A romanesque Vestibule
  • Louis Gabriel Eugène Isabey
  • Paris 1803 - 1886 Montévrain
  • A romanesque Vestibule
  • Watercolour and gouache over graphite, on paper,
  • signed with pen and brown ink on the upper right:
    E. Isabey
  • 333 × 247 mm

Eugène received his artistic training in the studio of his famous father, the portraitist and miniature-painter Jean-Baptise Isabey (1767-1855). However, he long nurtured dreams of going to sea and only gave these up under the financial pressure of his parents, in favour of a surprising début as a marine painter. His first showing at the Paris Salon of 1824 was already an enormous success. Afterward, he would regularly take part in this annual exhibition until the year 1878. His works were also shown at international salons in Berlin, Munich, and Vienna.

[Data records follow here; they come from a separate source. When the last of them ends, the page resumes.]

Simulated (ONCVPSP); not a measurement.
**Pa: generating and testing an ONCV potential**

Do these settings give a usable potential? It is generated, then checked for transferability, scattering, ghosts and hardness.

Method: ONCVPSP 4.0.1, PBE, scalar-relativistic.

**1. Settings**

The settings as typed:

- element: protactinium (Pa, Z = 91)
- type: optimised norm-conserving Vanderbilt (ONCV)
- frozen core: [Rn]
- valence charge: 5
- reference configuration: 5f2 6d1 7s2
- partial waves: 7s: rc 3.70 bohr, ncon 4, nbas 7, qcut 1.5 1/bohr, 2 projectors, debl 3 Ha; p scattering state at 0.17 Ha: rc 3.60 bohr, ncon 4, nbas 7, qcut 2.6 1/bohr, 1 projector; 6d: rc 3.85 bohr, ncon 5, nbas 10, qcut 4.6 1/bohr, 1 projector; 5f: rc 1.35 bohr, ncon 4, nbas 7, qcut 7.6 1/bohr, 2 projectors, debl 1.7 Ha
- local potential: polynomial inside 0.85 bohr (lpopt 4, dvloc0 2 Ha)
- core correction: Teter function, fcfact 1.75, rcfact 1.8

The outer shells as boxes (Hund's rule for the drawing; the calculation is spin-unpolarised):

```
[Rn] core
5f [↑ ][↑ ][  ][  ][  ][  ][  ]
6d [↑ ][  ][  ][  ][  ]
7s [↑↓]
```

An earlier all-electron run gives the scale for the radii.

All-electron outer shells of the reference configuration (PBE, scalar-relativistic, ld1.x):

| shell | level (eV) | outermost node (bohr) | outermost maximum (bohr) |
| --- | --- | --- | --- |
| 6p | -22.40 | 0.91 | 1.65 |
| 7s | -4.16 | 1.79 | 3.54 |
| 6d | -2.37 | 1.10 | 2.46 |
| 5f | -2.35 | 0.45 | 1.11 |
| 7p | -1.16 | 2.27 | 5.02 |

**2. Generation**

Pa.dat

The impressions of various journeys through Normandy and Brittany were of seminal importance for his landscapes. He likely made this architectural study there as well, which depicts the narrow vestibule of a Romanesque building. The hall’s ceiling is born by a ribbed vault, and symmetrical triple arcades frame the entrance to a cloister or chapterhouse.

The painterly boldness of the wash applied to the worn-down steps and the vault bestows a particularly lively atmosphere upon the study. Isabey’s watercolours were famed during his lifetime for precisely this aura of authenticity.